An editorial / By Dale McFeatters
Scripps Howard News Service
July 22, 2005
As of late Thursday, British police were trying to determine why the copycat attacks were so amateurish and ineffective. The most serious explosion blew out some windows on a bus, while another barely blew a hole in a backpack and yet another appears to have fizzled altogether.
But the targeting of three subway trains and a bus fit the pattern of the deadly July 7 assault when four bombers killed themselves and 52 of their fellow countrymen. And the authorities were convinced that Thursday's bombs, even though duds, were meant to kill.
British police quickly and efficiently identified the suicide bombers - three of Pakistani descent, one of Jamaican, all Muslims and all British citizens - and were well on their way to breaking up what appears to have been an al Qaeda cell. At British request, Pakistani police are searching for Haroon Rashid Aswat, an aide to a radical cleric already in a British prison and a suspected al Qaeda operative, who visited and telephoned the bombers in the days leading up to the attack.
If al Qaeda is no longer able to pull off wholesale terrorist spectaculars like 9/11, it is still able to kill at a retail level and the only antidote seems to be vigilance, good intelligence and relentlessness in tracking down the perpetrators.
Once again there will be speculation about why young Muslim men, living in comfortable circumstances with stable families, would turn so violently against innocent civilians.
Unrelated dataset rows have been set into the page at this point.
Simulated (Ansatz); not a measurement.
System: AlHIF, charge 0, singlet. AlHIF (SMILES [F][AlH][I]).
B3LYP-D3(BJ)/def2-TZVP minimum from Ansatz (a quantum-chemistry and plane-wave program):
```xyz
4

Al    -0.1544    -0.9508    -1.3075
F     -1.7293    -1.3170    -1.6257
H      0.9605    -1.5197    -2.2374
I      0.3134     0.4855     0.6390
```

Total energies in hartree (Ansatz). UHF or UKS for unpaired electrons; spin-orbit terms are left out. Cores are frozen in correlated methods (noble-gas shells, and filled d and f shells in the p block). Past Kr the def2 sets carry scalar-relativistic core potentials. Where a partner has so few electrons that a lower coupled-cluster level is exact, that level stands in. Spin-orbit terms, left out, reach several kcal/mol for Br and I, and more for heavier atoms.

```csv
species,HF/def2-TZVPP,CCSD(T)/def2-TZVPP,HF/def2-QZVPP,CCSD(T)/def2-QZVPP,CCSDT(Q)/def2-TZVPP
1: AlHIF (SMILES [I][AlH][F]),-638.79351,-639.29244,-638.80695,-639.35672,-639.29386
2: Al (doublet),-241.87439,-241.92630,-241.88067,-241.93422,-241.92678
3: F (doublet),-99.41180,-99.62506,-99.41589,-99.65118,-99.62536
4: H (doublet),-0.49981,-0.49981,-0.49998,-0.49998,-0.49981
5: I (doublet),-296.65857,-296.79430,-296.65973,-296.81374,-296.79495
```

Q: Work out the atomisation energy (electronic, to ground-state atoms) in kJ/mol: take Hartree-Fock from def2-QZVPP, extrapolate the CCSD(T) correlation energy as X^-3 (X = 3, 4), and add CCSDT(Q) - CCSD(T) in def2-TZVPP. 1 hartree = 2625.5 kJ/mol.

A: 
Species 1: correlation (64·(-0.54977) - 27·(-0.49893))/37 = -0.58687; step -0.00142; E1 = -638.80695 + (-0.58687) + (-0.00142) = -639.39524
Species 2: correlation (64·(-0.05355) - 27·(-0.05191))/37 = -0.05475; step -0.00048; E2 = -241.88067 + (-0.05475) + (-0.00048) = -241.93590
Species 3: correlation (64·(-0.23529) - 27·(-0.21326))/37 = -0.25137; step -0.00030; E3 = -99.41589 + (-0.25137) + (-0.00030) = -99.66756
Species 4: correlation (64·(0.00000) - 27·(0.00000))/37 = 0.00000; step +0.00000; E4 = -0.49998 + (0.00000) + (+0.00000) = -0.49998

There will be the usual accusations that it's despair over the wars in Iraq and Afghanistan or the Israeli-Palestinian conflict, but this is blame-shifting to deflect awkward attention from the religion and culture that inspired the terrorists.
But if those wars and conflicts went away tomorrow, does anybody believe this would placate the sullen, alienated and gullible young men in Europe's bleak immigrant suburbs?